Regarding naming - Artorius is a lower class plebeian so his brother (Mettelus) may be named after a past patron of the family, while he is named Titus which is a regular Roman first name, one of the several regular ones;

The naming conventions generally applied to the nobility whether plebeian or patrician, while lower class Romans did not conform;

New citizen or freedmen/women took a famous name from their patron, keeping first names so we have Magnus Flavianus who sounds perfectly fine.

I have no idea why you are sure Artorius is not a first century (family) name since I am pretty sure we do not have a census of all roman citizens to consult...
Not a famous one, yes sure but I doubt the novels will see Titus Artorius become famous beyond a primus pillius...


Regarding typos - the first edition of Soldier is bad indeed, but the second is much, much better - the success of that enabled the author to hire copyediting help...

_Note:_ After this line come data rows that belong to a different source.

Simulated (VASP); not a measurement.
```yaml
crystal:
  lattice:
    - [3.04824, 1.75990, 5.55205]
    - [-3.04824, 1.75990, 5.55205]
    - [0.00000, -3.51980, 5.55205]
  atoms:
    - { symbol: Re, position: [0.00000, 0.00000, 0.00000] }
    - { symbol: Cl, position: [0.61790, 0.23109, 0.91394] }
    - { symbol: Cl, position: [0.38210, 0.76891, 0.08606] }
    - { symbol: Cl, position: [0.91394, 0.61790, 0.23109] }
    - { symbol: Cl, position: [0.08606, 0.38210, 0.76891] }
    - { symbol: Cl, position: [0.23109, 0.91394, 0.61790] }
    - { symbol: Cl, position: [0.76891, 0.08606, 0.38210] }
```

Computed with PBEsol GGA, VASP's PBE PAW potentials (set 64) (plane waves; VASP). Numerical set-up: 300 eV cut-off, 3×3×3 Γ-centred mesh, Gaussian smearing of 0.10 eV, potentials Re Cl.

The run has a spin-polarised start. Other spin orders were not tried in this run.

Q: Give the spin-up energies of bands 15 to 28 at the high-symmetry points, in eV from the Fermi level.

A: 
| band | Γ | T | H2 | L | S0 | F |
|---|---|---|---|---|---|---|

Marius Mules indeed is a rookie novel but I liked it nonetheless though I agree it fits the "historical adventure" label more than "historical fiction" per se

Liviu said...

Oh and one more little comment about Soldier of Rome - there is no whitewashing of the massacres - Artorius and his pals kill women and children in cold blood, burn villages with people inside and all; James Mace (imho) is very well versed in the military side of Rome while the rest - eg politics, customs - does not jar

Gabriele Campbell said...

OK, I can agree about the different interpretation of 'assert power'. Germanicus' campaign was a punitive expedition for sure, and an attempt to restore the lost honour of Rome by regaining the eagles (he got back two of them). But in the end Tiberius called the thing off because it cost too much in men and money (he probably was jealous of Germanicus, too) and left the Germans east of the Rhine to themselves. Of course, it was called a victory in Rome and Germanicus got his triumphal parade. :) But Tacitus also says about Arminius: "undefeated in the field, he was without doubt the liberator of Germania," (and contradicts his own description of Idistaviso as Roman victory; I think it was probably more a stalemate).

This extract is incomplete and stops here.